[PATCH] D27133: Introduce element-wise atomic memcpy and memmove intrinsics

Thu Dec 1 12:26:20 PST 2016

reames added inline comments.

================
Comment at: docs/LangRef.rst:12684
+specifying the number of elements to copy, the fourth argument is size of
+the single element in bytes, the fifths argument is the alignment of the source
+and destination locations, and the sixths is a boolean indicating a volatile
----------------
igor-laevsky wrote:
> reames wrote:
> > It might be good to specify the alignment of source and destination separately.
> Why do you think this will be useful? This will definitely add some complexity to the possible transforms with this intrinsics.
I don't have a strong view here.  I just vaguely remembering someone wanting to do that to the memcpy intrinsic.

================
Comment at: docs/LangRef.rst:12704
+the destination location. These locations are not allowed to overlap. Memory copy
+is performed as a sequence of memory accesses where each access is guaranteed to 
+be at least ``element_size`` wide unordered atomic.
----------------
igor-laevsky wrote:
> reames wrote:
> > Hm, the wording isn't quite right.  As written, we could have six bytes to copy with an element size of 2 and be legally allowed to copy two three byte chunks.
> > 
> > Memory copy is performed as a sequence of memory accesses where each access is an even multiple of element size and aligned at an element size boundary.  (e.g. each element is accessed atomicly in source and destination buffer)
> > 
> > Also, add: 
> > The order of the copy is unspecified.  The same value may be read from the source buffer many times, but only one write is issued to the destination buffer per element.  It is well defined to have concurrent reads and writes to both source and destination provided those reads and writes are at least unordered atomic.  
> > 
> > This intrinsic does not provide ordering with respect to other memory accesses in adjacent code.  It can be used to implement a fence-like construct.
> Right. Thanks for catching this!
> 
> > Memory copy is performed as a sequence of memory accesses where each access is an even multiple of element size
> 
> Not sure, why it should be even multiplier? I think it's fine to copy any number of elements in a single operation, only importance is to never copy them partially. 
> 
> > This intrinsic does not provide ordering with respect to other memory accesses in adjacent code. It can be used to implement a fence-like construct.
> 
> Since there is no ordering, why it can be used as a fence-like construct?
w.r.t. "even multiple" you're right.  The even can be dropped.  The key word is "multiple".

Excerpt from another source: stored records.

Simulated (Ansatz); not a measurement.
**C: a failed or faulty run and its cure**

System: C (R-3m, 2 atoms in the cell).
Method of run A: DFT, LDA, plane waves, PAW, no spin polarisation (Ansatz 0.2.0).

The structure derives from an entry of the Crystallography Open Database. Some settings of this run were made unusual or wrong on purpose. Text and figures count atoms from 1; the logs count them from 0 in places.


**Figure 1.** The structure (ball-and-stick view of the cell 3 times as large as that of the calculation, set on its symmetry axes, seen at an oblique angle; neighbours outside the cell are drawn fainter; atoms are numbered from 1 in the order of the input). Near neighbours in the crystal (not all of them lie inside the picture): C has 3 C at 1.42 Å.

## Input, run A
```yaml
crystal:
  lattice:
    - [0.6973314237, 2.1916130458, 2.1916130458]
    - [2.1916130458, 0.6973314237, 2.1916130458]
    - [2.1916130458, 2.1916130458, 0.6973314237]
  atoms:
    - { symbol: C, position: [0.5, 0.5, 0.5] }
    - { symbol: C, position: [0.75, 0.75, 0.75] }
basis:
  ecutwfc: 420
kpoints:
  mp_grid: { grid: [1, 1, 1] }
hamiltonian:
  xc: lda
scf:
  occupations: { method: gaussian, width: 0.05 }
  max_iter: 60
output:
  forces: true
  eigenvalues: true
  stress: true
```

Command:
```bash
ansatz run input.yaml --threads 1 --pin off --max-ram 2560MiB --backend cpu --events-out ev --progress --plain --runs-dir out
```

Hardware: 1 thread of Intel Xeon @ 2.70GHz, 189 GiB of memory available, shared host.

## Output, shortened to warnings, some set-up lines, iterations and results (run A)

w.r.t. the fence instruction, that's spell check dropping a word.  It should have been "It can NOT be used..."

================
Comment at: docs/LangRef.rst:12711
+Call to the '``llvm.memcpy.element.atomic.*``' is lowered to call to the symbol
+``__llvm_memcpy_element_atomic``. Only first four arguments are passed to this
+call.
----------------
igor-laevsky wrote:
> reames wrote:
> > If we're just going to ignore the volatile argument, should we have it?
> > 
> > Also mention that the optimizer may inline the copy if profitable.
> Plan is to use volatile to disable all optimizations involving this intrinsic. Much in a same way as original memcpy does.
Ok.

================
Comment at: include/llvm/IR/Intrinsics.td:766
+def int_memcpy_element_atomic  : Intrinsic<[],
+                                           [llvm_anyptr_ty, llvm_anyptr_ty,
+                                            llvm_anyint_ty, llvm_i32_ty,
----------------
igor-laevsky wrote:
> reames wrote:
> > The first argument is the return type right?  Shouldn't that be void?
> I'm not sure if there is any semantic difference between specifying empty list as a return value or specifying list with a single element which is llvm_void_ty. However I see that all other intrinsic definitions describe void return type as an empty list, so anyway it's better to be in sync with the rest of the code.
I think I just misread the code.  I thought you had three llvm_anyptr_ty arguments.  I now see the third is an llvm_anyint_ty.

https://reviews.llvm.org/D27133